The Fine Arts Department at the American Samoa Community College (ASCC) presented its student showcase for the spring 2023 semester with a production of the short play “Lefusina” on May 3rd. “Lefusina”, written by former ASCC faculty member Dr. Sybil Johnson, combined drama, song and dance to tell a story not unlike a Western fairytale, but from a decidedly Samoan angle. The ensemble performing the work combined students from this semester’s Speech, Drama and Music classes, under the direction of Fine Arts chairman Kuki Tuiasosopo, with assistance from Art facilitator Regina Meredith-Fitiao and Music instructor Leagatonu Loretta Puaauli.
Performed in the College’s Lecture Hall to a capacity audience, “Lefusina” delighted those in attendance with its mixture of Western and traditional Samoan performance elements. The play also reflects the Fine Arts Department’s intentions to showcase more material with a Samoan or Pacific emphasis. “In the past, our students have applied their talents to stage productions based on Broadway musicals,” reflected Tuiasosopo, “but we feel it’s time to give them more exposure to the artistic expression being produced by Samoans and other Pacific islanders in the field of drama, as well as visual arts and music. The idea we’d like to instill is that life in our country and our region deserves expression through just as much as anything being done in the rest of the world.”

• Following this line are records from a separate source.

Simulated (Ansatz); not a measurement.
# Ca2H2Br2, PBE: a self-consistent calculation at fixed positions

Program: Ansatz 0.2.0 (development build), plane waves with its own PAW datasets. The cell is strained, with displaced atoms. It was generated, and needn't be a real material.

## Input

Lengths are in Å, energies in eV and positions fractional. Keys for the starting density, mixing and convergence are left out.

The Fine Art Department’s staging of “Lefusina” follows-through, thematically speaking, from its showcase production last semester, which was a performance piece staged in December 2022 to accompany the event “U’A: A Visual Exhibition Performance”, a celebration of the historical legacy and ongoing cultural significance of siapo. The December event featured not only a siapo exhibition, but also an original musical play written by Meredith-Fitiao in collaboration with Tuiasosopo and Puaauli, and performed by Fine Arts students. In the play, set 100 years from now, two ASCC students meet at a museum to go through a box of siapo and related artifacts, and with each item they take out, something magical happens. “One interpretation of the play might be that the magic that happens with art represents the beliefs, hopes and dreams of our culture, which are meant to be preserved and re-discovered,” offered Tuiasosopo.
The success, in both artistic and educational terms, of the “U’A” and “Lefusina” productions have informed the Fine Arts Department’s decision to keep its focus on works that explore life and culture in Samoa and the Pacific. While some might assume that Samoan and Pacific-oriented works are few and far between, Tuiasosopo emphasized how this is far from true. “There are materials out there for more Samoan-themed theatrical productions,” he explained. “Samoan writers like Albert Wendt and Sia Figiel have written theatrical pieces with Samoan themes. The late John Kneubuhl had his groundbreaking work ‘Think of A Garden,’ another piece we could do. Dr. Sybil Johnson is continuing to adapt Samoan legends for the stage. There are also plays that have more of a trans-regional slant, such as ‘The Last Virgin in Paradise’ by Vilsoni Hereniko.”
Tuiasosopo further suggested that the Fine Arts Department could provide a resource that encourages original work. “I myself have thought of writing a musical piece based on Samoan modern history,” he shared, “but I’ll get back to you on that. For now, there’s a lot of material out there that perhaps our people are not aware of, even though it may be quite well known in other areas of the Pacific. Having that said, I believe we should recognize Samoan and even non-Samoan playwrights who bring Samoan themes and perspectives to the theater. Speaking as Fine Arts chairman, for me t’s an honor watching these works come to life on stage, and I know it’s a valuable educational experience for our own talented and gifted students.”
ASCC President Dr. Rosevonne Pato has expressed her support of the Fine Arts Department’s intentions to continue exploring the artistic resources offered by Samoan and Pacific artists. Following the production of “Lefusina”, the ASCC President publicly thanked via official memo Tuiasosopo, the Fine Arts faculty and its students for a successful production despite the disruption to their rehearsal schedule caused by the late April measles lockdown. “The play was a great outcome to witness,” wrote Dr. Pato, “especially knowing how resilient and flexible our students were in adjusting their time of preparation with the closure of classes last week. This truly shows how talented and resourceful our students can be. The presentation also marks an achievement of the ASCC mission of integrating our language and culture into our curriculum and the student learning experience!”